TOKYO — When World No. 1 Novak Djokovic decided to get on a plane for Tokyo, the complexion of the Olympic tennis tournament changed instantly. Instead of being remembered for the big-name players who didn’t show up, the Tokyo Games will now be a pivot point in Djokovic’s quest for the historic “Golden Slam” – winning all four majors and Olympic gold in the same year.
But American Frances Tiafoe is perhaps one of the few players in the field here eager for the opportunity to face him.
Though he’s currently the fifth-ranked American and No. 53 in the world, a spate of Olympic defections has made Tiafoe the de facto face of the U.S. team in Tokyo. And if he ends up facing Djokovic somewhere in the draw, the 23-year-old is exactly the type of flashy, boom-or-bust type player that could be problematic for the 20-time Grand Slam champion.
“He’s a straight pro,” Tiafoe said. “His process every day is crazy. I’m not surprised he’s playing. He’s trying to achieve something extremely crazy this year, and obviously I hope I can be a guy to stop him. I love seeing greatness and if I can stop it, that would be cool. We’ll see. I don’t mind the matchup against him.”
There’s a reason Tiafoe would go into a match against Djokovic with some confidence. When they faced off in the second round at the Australian Open earlier this year, Tiafoe played excellent tennis to even the match at one set apiece and took the third set to a tiebreaker. Even in the fourth set, Tiafoe produced punishing groundstrokes and didn’t fade until the last couple games, finally succumbing after a 3½-hour battle.
“I thought we both played on a pretty high level,” Djokovic said after that match. “I mean, he pushed me to the very limit I think.”
Similar to when they met in Australia, the Tokyo Games will be played on a hard court in hot, humid conditions that bothered Djokovic. And with the Olympics being played in a best-of-three format instead of the best-of-five that Djokovic has dominated at the Grand Slams, there’s certainly more potential for the variance that a player like Tiafoe can create.
“I like more playing Novak in 2-out-of-3 than 3-out-of-5,” Tiafoe said.
Djokovic, of course, isn’t the only big-name player in the field. Despite top-10 mainstays like Roger Federer, Rafael Nadal and Dominic Thiem pulling out, the draw still has No. 2 Daniil Medvedev, No. 4 Stefanos Tsitsipas, No. 5 Alexander Zverev and No. 7 Andrey Rublev.

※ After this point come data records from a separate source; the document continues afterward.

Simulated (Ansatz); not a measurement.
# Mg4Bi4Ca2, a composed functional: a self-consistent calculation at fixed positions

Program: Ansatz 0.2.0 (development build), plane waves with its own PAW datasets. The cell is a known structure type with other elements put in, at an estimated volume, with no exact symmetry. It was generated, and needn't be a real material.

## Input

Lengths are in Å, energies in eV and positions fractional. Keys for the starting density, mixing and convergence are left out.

On paper, it would have been a good opportunity for the highest-ranked young American players like Reilly Opelka, Taylor Fritz and Sebastian Korda to take their shot at a medal but Tiafoe jumped at the opportunity when they bowed out.
“It means everything (to be an Olympian),” he said. “That’s what it’s about. This is another milestone in my career I can check off. I’m forever an Olympian, but I’m looking forward to rubbing elbows with all the great athletes. They’re throwing you in with greatness.”
Though Tiafoe has struggled to produce week-in, week-out consistency on the ATP Tour, he’s had a knack for playing his best against the top players and on the biggest stages. He pushed Federer to five sets at the 2017 U.S. Open, reached the quarterfinals of the 2019 Australian Open and most recently knocked off Tsitsipas in the first round at Wimbledon.
“I count myself as a darkhorse at any particular moment,” he said.
And the Olympics has been a surprisingly good event for darkhorses over the years. At the height of Federer’s dominance in 2004, Chile’s Nicolas Massu created the highlight of his career by beating American Mardy Fish for the gold medal. In the 1992 event, which included players like Pete Sampras, Jim Courier and Stefan Edberg in their prime years, Marc Rosset came through the draw for the gold over Jordi Arrese, a player who never advanced past the third round of a Grand Slam. And on the women’s side, Monica Puig — who had previously captured just one WTA Tour event — pulled a series of shocking upsets in Rio five years ago to win a gold medal.
“It’s a completely different format, it’s a team event, everyone is super nervous,” Tiafoe said. “You’re trying to fight for a medal. It’s not like you’re with your whole individual team. It’s different. Everyone is out of their comfort zone and how do you get comfortable being uncomfortable? I feel like for me it’s kind of open and I’m just going to have a good experience and try to play my best.”